At our weekly markets on Fridays, you probably noticed that we usually have a lot of bread. If you ever wondered where this bread comes from and what to do with it once you bring it home with you, then here are some answers.
One of our main suppliers at BFC is Mikaelsgården, a day shelter in Uppsala. It is part of Stadsmission and is dedicated to help people in need (e.g., providing access to showers or computers, and handing out food). They receive a lot of donations from stores, especially bakeries all over Uppsala. Since they collect way more food than they can distribute, they partnered up with us to reduce their food waste. We are very happy for their ongoing support and awareness of food waste
So now that you know where the bread is coming from you might be even more interested in taking a loaf of bread at our markets. But how to keep it fresh for a whole week so you have enough bread till the next BFC market? Well, that is a question that cannot be answered so easily but here are some rule-of-thumbs that you can consider.
There are plenty of possibilities to store and use the bread so it might be very confusing. But don’t worry, we have created a bread algorithm that will help you decide what to do with it.
Two main issues can cause bread to go bad: drying out and molding. Often the best method to prevent the one actually favors the other. For example, putting the bread into a closed plastic bag traps the water in the bread and prevents drying out but the humidity is also a good environment for mold. So, the best method should balance the humidity.
This is the case if you store the bread in a closed container, such as a bread box, at room temperature. Not too much humidity is trapped inside, and the bread is protected from mold spores in the air. Buying a breadbox might therefore be a good investment. Alternatively, you can repurpose your turned off microwave as a breadbox. In a breadbox the bread usually keeps fresh for 3 to 4 days.
Another way is to put the bread in a paper or plastic bag at room temperature. In the paper bag the bread dries out faster but is less likely to mold while in the plastic bag it is the other way around. So, make sure to check the bread for mold before eating especially if you are storing it in a plastic bag. Bread that has moldy spots should be thrown away completely since the mold spreads much wider than it is visible. Moldy bread can lead to food poisoning and is therefore not safe to eat.

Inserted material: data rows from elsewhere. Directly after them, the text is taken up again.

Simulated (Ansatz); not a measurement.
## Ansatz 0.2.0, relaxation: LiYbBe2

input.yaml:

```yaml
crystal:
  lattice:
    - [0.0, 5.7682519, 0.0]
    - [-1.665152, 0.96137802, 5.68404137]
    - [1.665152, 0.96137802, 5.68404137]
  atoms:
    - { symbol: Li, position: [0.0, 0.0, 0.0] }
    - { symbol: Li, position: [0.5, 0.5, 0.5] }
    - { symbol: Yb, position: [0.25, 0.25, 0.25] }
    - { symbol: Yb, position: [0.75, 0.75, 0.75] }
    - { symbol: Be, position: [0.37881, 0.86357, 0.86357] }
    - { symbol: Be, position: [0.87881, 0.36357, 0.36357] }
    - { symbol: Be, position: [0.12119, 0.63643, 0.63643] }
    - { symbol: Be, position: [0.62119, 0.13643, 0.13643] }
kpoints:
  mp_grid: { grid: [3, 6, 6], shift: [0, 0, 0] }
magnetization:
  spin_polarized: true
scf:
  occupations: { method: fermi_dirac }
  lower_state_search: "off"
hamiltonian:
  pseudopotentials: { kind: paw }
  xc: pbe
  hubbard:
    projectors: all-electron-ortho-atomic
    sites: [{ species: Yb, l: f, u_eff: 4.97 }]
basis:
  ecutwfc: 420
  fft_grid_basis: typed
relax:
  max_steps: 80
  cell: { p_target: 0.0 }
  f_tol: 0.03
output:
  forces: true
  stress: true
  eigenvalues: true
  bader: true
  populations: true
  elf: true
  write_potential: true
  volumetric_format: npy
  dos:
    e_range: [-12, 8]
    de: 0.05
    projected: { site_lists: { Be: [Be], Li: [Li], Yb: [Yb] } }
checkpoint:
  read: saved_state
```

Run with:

The second factor that is important for bread storage is the temperature. When bread goes stale, it is not just water leaving the bread but also due to starch molecules in the bread crystallizing. This process might sound scary but the bread is still safe to eat, it just does not taste as good. Storing the bread at low temperatures favors the formation of starch crystals, therefore, the bread should be stored at room temperature and not in the fridge. However, on a hot and humid summer day bread can get moldy within a day and you might want to store it in the fridge then.
Even if the bread becomes stale, you can still enjoy eating it with the help of some little tricks. For small amounts of bread, you can slice it and toast it in a pan or a toaster. For large amounts of bread, for example a whole loaf of bread, you can wrap it in a wet towel and store for a few hours or better overnight in the cold oven (or fridge in the summer). Then you remove the towel and bake the loaf in the oven until it is crispy again. Or you make a delicious meal out of old bread such as bread dumplings, French toast or croutons.
Finally, for long term storage the bread can be put in the freezer for up to 4 months. If you slice it before freezing, you can thaw it in the right portion size whenever you need it.